The above example is an aggregation operation iterated two times. However, it will be apparent for persons in the art to implement an iterative aggregation in the following manner, even if the iterative times are more than two: that is, a next aggregation operation is implemented further based on an answer set of a previous aggregation operation until all the aggregation operations are complete.
FIG. 5 shows the flow chart of aggregation description.
At first, in the step S501, the current aggregation is described.
Then in the step S502, it is determined whether or not there is an iterative aggregation operation. If there is, the step returns to S501 to continue describe a next aggregation. If not, the process ends.
The restriction describing unit 402 describes the restrictions for an aggregation operation.
In particular, the restriction describing unit 402 describes the restrictions on the dimension(s) described in the body portion of the aggregation description.
The description of the restrictions on a networked relational dimension includes the description on the transitive rules of the bi-ary relations between the roles of the dimension. The transitive rules herein mean the logic rules for describing the transitive relations between the roles and are the restriction conditions when searching a specific entity instance (sub-graph) in a networked relational dimension table.
In addition, when describing the restrictions, it can describe some other attributes of the networked relational dimension as the additional restrictions for searching a specific entity instance (sub-graph).
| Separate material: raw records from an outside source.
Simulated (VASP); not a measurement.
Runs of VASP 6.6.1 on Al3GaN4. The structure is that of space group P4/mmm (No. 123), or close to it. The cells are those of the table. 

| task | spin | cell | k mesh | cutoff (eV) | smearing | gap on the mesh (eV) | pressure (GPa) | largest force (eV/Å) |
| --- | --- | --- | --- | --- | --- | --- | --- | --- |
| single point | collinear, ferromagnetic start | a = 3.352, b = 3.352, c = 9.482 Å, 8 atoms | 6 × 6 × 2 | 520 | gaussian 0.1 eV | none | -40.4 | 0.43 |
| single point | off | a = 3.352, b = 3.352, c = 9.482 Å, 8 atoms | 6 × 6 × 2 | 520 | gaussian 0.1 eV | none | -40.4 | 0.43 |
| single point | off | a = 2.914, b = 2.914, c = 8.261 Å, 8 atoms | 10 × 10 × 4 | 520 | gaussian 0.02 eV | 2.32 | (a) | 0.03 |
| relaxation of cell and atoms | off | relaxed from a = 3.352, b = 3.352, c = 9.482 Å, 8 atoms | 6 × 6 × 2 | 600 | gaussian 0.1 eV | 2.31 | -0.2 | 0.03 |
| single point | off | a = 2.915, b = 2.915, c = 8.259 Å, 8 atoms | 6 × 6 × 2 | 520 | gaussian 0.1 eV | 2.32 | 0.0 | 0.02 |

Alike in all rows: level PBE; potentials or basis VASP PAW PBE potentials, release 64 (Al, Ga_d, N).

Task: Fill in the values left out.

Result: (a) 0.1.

The restrictions on the other attributes include the restrictions to the labels (type attributes) and the weights (value attributes) in a multi-labeled and multi-weighted graph, and the restrictions to the attributes of the roles themselves.
The multi-labels in the multi-labeled and multi-weighted graph are the type attributes of the relations of the roles shown in FIG. 3B, the multi-weights are the value attributes of the relations of the roles. In particular, the attribute “type” is the label between the role “holder” and the role “owner”, and the attribute “percent.” is the weight between the role “holder” and the role “owner”.
FIG. 6 shows the flow chart for describing the restrictions.
At first, in the step S601, one of the transitive rules between the roles in the body portion described in the aggregation description is described.
Then in the step S602, it is judged whether or not there are the other attributes relative to the one of the transitive rules in the aggregation description that need to be described. If it is yes, then the process goes to the step S603 to describe the other attributes. Otherwise, the process goes to the step S604.
In the step S604, it is judged whether or not there exist other transitive rules between the roles in the body portion described in the aggregation description. If it is yes, then the process goes to the step S601 to continue the description. Otherwise the process ends.
The specific restrictions on the “Indirect_sharehold(Holder:“A”, Owner:x, Type:t)” in the aggregation description are described as follows, according to the above process.


	IndirectSharehold(holder:x, owner:y, type:t):-
	Shareholding(holder:x, owner:y, type:t).
	IndirectSharehold(holder:x, owner:y, type:t):-
	IndirectSharehold(holder:x, owner:z, type:t),
	Shareholding(holder:z, owner:y, type:t).

In above description, the first two lines describe the transitive rule between the role x and the role y which have the direct transitive relation, as well as the limitation on the attribute “type”. We call the transitive rule between the role x and the role y which have the direct transitive relation as a non-recursive rule.
In above description, the last three lines describe the transitive rule between the role x, the role y and the role z which have the indirect transitive relations, as well as the limitation on the attribute “type”. We call the transitive rule between the role x and the role y which have the indirect transitive relation as a recursive rule.
When describing the restrictions, the other attributes may be further restricted, which may be determined in response to the requirement of aggregation operation. For example, the value attribute of the “percent.” may be further restricted to no later than a predefined value,
It will be apparent for persons in the art to conduct the above description by using any logical description language, without being limited to the above embodiments.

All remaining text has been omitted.